Deck: Although the parade may have gone by for Hollywood’s Golden era, it is only just beginning for those involved in film preservation.
Starting his career as a documentary film maker in Alaska, North America, film restoration and preservation could not have been further from the mind of Reed Bovee, now Chief Technical Officer at Reflex Technologies (Burbank, CA, USA). However, when the lack of available good quality archival footage of historic events became apparent, Bovee and his colleagues decided to build a film scanner to meet the demand.
First demonstrated at the annual convention of the National Association of Broadcasters (NAB; Washington, DC, USA) in 2012, the company’s prototype film scanner was immediately recognized as a valuable film preservation tool, bringing Reflex Technology its first customers.
“In the early days of motion pictures,” says Bovee, “a nitrate film base was used as the transparent substrate for the photosensitive emulsion used to expose photographic images. Degradation of this film results in an amber, brown or yellowish film discolouration, blistering or bubbling of the surface and a film that is possibly stuck together or decomposed into a brittle residue.”
Although nitrate-based film is extremely flammable, it was used in most film-based stock until the late 1940s when it began to be replaced with that made of less-flammable cellulose triacetate (also known as safety film). However, although this cellulose triacetate-based film is less flammable, it is still subject to decomposition.
“When cellulose acetate film base decomposes,” says Bovee, “it produces a vinegar-like odor which indicates that acetic acid is leaching from the film base and breakdown has begun.” This can cause cloudy images, make one layer of the film adhere to the next resulting in changes in the film’s surface characteristics (known as ferrotyping) and loosen the emulsion from the base. The film can also shrink resulting in individual frames becoming cupped or curved. “Eventually, at the later stages of decomposition, the film becomes increasingly brittle, and transforms into powder,” says Bovee.
Today, polyester-based film has replaced cellulose acetate as the preferred medium for motion picture prints since it is stronger, more resistant to tearing and less brittle. Since such polyester-based film is far more durable and resistant to degradation than cellulose acetate-based film, distribution prints can survive for long periods since the film base does not decay or emanate odors.
One of the most important methods to preserve old footage is image digitization. To perform this task, film scanners must not harm the original film or add any new artifacts. Furthermore such systems must be capable of digitizing numerous different types of film stock, ranging from 8mm, Super 8mm, 16mm to 35mm. All of these different film types may contain different image formats. For example, the image area of 16mm film is 10.26 x 7.49 mm while that of 35mm film is 21mm x 18mm.
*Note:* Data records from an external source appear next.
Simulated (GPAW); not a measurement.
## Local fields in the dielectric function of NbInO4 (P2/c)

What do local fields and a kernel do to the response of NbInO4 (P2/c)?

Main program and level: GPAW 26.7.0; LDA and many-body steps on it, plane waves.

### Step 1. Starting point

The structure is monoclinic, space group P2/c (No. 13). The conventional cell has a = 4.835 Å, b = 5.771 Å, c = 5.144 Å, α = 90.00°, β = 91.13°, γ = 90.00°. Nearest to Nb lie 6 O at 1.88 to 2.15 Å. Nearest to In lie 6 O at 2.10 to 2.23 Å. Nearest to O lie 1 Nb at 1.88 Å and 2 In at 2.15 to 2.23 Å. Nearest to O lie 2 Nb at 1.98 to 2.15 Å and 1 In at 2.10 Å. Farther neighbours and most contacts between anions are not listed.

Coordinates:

Each of these film types vary in type and size of perforation pitches that they use and whether they use single or double perforations with which a camera (in the case of a film negative) or projector (in the case of a film positive) would advance the film. As well as having a variety of image formats and perforation sizes, many may incorporate either magnetic or optical soundtracks (Figure 1).
“To digitize such film formats,” says Bovee, “conventional digitizers use sprocket-based mechanisms to advance the film over a scanning mechanism. Unfortunately, this necessitates the use of multiple sprocket formats to accommodate every film type. Worse, should a film be shrunken by as little as 2%, or if the film is creased down its length, the use of sprocket-based mechanisms cannot be used. Furthermore, such conventional scanners often limit how much of the film area can be scanned, not allowing the outer edges of the film (that may contain essential information) to be digitized. To convey these different types of film through a film scanner without damage, the use of sprocket less systems allow even very badly preserved film to be handled.
However, it is not just film transportation that plays an important role in accurate film digitization. As each frame is presented to the scanning mechanism, it must lie as flat as possible to ensure that the entire image area is sharply focused, and that there is no reduction of the captured image’s brightness or saturation at the periphery compared to the image center (a phenomena known as vignetting).
As well as capturing fidelity images, today’s film-based scanners must incorporate pick-ups (to capture sound from magnetic soundtracks) and a means of interpreting the optical soundtrack so that it can be converted to digital sound files. Finally, such scanners must be capable of creating digital image and sound files in a number of different formats such as Microsoft’s uncompressed Audio Video Interleave (AVI) format, Apple Inc.’s QuickTime files or as individual bitmapped (BMP), Tagged Image File Format (TIFF) or Digital Picture Exchange (DPX) files for digital restoration or print back to film stock.
To control film transport, film illumination, digitization, color correction and image storage, the Reflex scanner employs both a programmable logic controller (PLC) and a host-based PC. At each scanning station, two monitors are used to display captured images and the image processing software used to perform image restoration (Figure 2).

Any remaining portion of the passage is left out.